Franklin D. Roosevelt wasn’t always “Franklin D. Roosevelt.”
As President Barack Obama delivers his State of Union Address on Tuesday and devises his reelection strategy, he should understand the implications of this statement and act on them. Whether this election will have major consequences for our future and what Obama’s place in history will be could both depend on the willingness of the president and Democrats to do so.
Obama and his advisers are likely tempted to opt for a stand-pat reelection effort because of the improving unemployment numbers. That may be enough to get him reelected. But it won’t be the sort of transformative election that could secure his place in history as a great president — which acting on that FDR statement could achieve.
To understand why, look to the seemingly schizophrenic results of two recent polls. A December Gallup Poll found that 64 percent of Americans see Big Government as the nation’s largest threat, while only 26 percent see Big Business as the greatest threat.
A month earlier, however, 75 percent of Americans surveyed in a Wall Street Journal/NBC poll said that “the current economic structure of the country is out of balance and favors a very small proportion of the rich over the rest of the country,” the “power of major banks and corporations” needs to be reduced and the rich should not receive tax breaks. Sixty percent strongly agreed with this. Only 12 percent disagreed, 6 percent strongly.
How can overwhelming majorities believe both that the power of Big Business needs to be reduced and Big Government is a greater threat than Big Business?
The answer is in another response in that November poll: 74 percent said Obama has “fallen short” of expectations in “improving oversight of Wall Street and the banks.” Only 18 percent said he lived up to expectations. By 66 percent to 29 percent, respondents said Obama hasn’t lived up to their expectations in “standing up to Big Business and special interests.”
So the reason most Americans fear Big Government more than Big Business is that the former has failed to control the latter — and instead assumed the role of enabler.
If Obama were to stand up to big business, the public’s view of government — and him — could improve rapidly.
That brings us back to the statement above about Roosevelt and how it affects the 2012 elections — since high, if declining, unemployment is probably the greatest obstacle to Obama’s reelection. No president for more than 70 years has been reelected with unemployment above 7.5 percent — as it is likely to be in November.

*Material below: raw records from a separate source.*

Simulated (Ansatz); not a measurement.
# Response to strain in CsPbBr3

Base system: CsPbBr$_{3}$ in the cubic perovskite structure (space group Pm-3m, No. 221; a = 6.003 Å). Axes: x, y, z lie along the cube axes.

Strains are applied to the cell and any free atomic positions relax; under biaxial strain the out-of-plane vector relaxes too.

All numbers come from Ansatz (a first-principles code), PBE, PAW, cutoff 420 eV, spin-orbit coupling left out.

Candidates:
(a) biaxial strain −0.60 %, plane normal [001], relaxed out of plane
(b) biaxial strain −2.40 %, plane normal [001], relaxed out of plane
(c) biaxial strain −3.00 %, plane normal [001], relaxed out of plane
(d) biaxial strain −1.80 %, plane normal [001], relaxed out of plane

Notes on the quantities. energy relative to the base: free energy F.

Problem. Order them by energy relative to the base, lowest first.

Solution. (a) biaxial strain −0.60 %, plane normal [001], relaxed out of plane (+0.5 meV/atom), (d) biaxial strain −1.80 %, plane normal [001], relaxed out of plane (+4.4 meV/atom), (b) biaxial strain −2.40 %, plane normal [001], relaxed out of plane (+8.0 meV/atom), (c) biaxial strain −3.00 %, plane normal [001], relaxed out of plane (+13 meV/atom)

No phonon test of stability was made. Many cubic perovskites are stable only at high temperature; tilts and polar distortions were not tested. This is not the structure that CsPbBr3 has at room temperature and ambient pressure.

If we go a little further back, however, unemployment was at 16.9 percent in 1936. FDR was reelected that year with 60.8 percent of the popular vote, carrying all but two states and winning the Electoral College vote 523 to 8.
But the Roosevelt who won that landslide — despite an unemployment rate nearly twice what it is now — was not the FDR of 1932, or even 1933. He was the man we now think of as “Franklin D. Roosevelt” — a role he took on in 1935 and 1936.
Prior to his 1932 election, Roosevelt was famously described by Walter Lippmann as “an excessively cautious politician” who was “no crusader,” “no enemy of entrenched privilege.” That characterization seems to fit President Obama so far — even if it did not fit 2007-08 Candidate Obama.
At the start of his presidency, FDR also sought consensus — and got a great deal of it. In his inaugural address, he denounced the “money changers,” but he was simultaneously consulting with leading financiers about how to solve the banking crisis. Roosevelt didn’t turn on the banks, even though there was overwhelming public opposition to them.
“The president drove the money changers out of the Capitol on March 4,” Rep. William Lemke of North Dakota complained, “and they were all back on the 9th.”
There were important accomplishments during the first two years of the Roosevelt administration — as there were in the first two years of the Obama administration. But by 1935, many Americans began thinking that the New Deal was not doing enough to restore balance in the economy by curbing the power of the rich, the big banks and corporations.
It was progressive agitation, union activities and popular movements (collectively identified as “Thunder on the Left”) in 1934 and 1935 — combined with FDR’s belated realization that Big Business wasn’t going to play ball with him — that ultimately led Roosevelt to shift to more progressive policies and proposals.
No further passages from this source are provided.